I’m searching for the family of Tanya Freilicher / Frejlikher / Freilikher (and variations) who had two daughters, Dina and Vitya. Tanya was my father’s aunt, and they lived in Ekaterinoslav Gubernia. It’s clear for me that Freilicher was her husband’s surname, but I don’t know his first name. I’m sure that in 1932 Tanya, Dina, and Vitya were still living in Ukraine. This is all I know about them.
Is your Freilicher family the same as my Freilicher family?
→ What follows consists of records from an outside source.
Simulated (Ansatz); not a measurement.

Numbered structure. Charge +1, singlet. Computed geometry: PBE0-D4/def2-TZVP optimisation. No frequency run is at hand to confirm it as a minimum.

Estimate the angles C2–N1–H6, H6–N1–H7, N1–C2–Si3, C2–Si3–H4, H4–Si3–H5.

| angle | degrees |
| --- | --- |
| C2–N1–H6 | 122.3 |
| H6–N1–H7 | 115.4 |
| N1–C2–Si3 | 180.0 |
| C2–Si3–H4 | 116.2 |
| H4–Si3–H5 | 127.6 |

Looking forward to hearing from you.
Eliana Aizim
from Rio de Janeiro, Brazil

May 10: Vladimir responds the next day with the information on his Freilicher family, including the name of the town they came from and the neighboring large city.
... It was a surprise for me to receive your letter. It is possible that the Freilicher family you are searching for is the same as mine. Cause my grandfather lived in Ekaterinoslav Gubernia in small town Krivoj Rog not far from Ekaterinoslav. There my father was born in 1931. Then in 1932 they moved to Leningrad (Saint-Petersburg) Russia. I know that my grandfather had relatives, his brother Schlayme moved to the USA in 1912 and lived in Toledo OH. Unfortunately that’s all I know about my relatives.

Thank you very much for your letter, if you know any other information, please let me know.
Vladimir Freilicher
from Saint-Petersburg, Russia

May 11: Eliana replies and notes that her Freilikher family came from Konstantinovka, not very close to where Vladimir’s Freilichers came from.
I think that there might be a possibility of your family being related to my family due to the fact that both families lived in the same region of Ekaterinoslav Gubernia. Although the city where my Freilikhers lived was Konstantinovka, quite far away from yours. But I still think it’s possible.
I’ll keep your information in follow-up, just in case.
Please feel free to write to me.

May 12: Vladimir replies to Eliana that three years earlier he corresponded with yet another Freilikher, who happens to have family coming from Konstantinovka.
Hello Eliana,
It’s great that you have mentioned that the Freilikhers you are searching for lived in Konstantinovka. About three years ago I found an article signed by Valentin Freilikher. I sent a message to him, and here is his reply to me:

Dear Vladimir,
Thank you for the message. It looks like we are just namesakes. My father says he has never heard about any relatives in Krivoy Rog. His family was from Konstantinovka (Donbas), then they moved to Stavropol where his parents and brothers where killed by Germans. We lived in Kharkov from 1945 till 1991. Now I’m a Professor of Physics at Bar-Ilan University in Israel.

With best regards,
Valentin Freilikher
I hope that this letter will help you....
With best regards,

May 13, 2004: Eliana sends Valentin Freilikher a detailed query explaining what she’s looking for.
I was recommended to you by Mr. Vladimir Freilicher, from Saint Petersburg, Russia, who exchanged emails with you in 2001. He said that your family lived in Konstantinovka, Ukraine. I also had Freilikher family from Konstantinovka. For this reason I’ll tell you my story.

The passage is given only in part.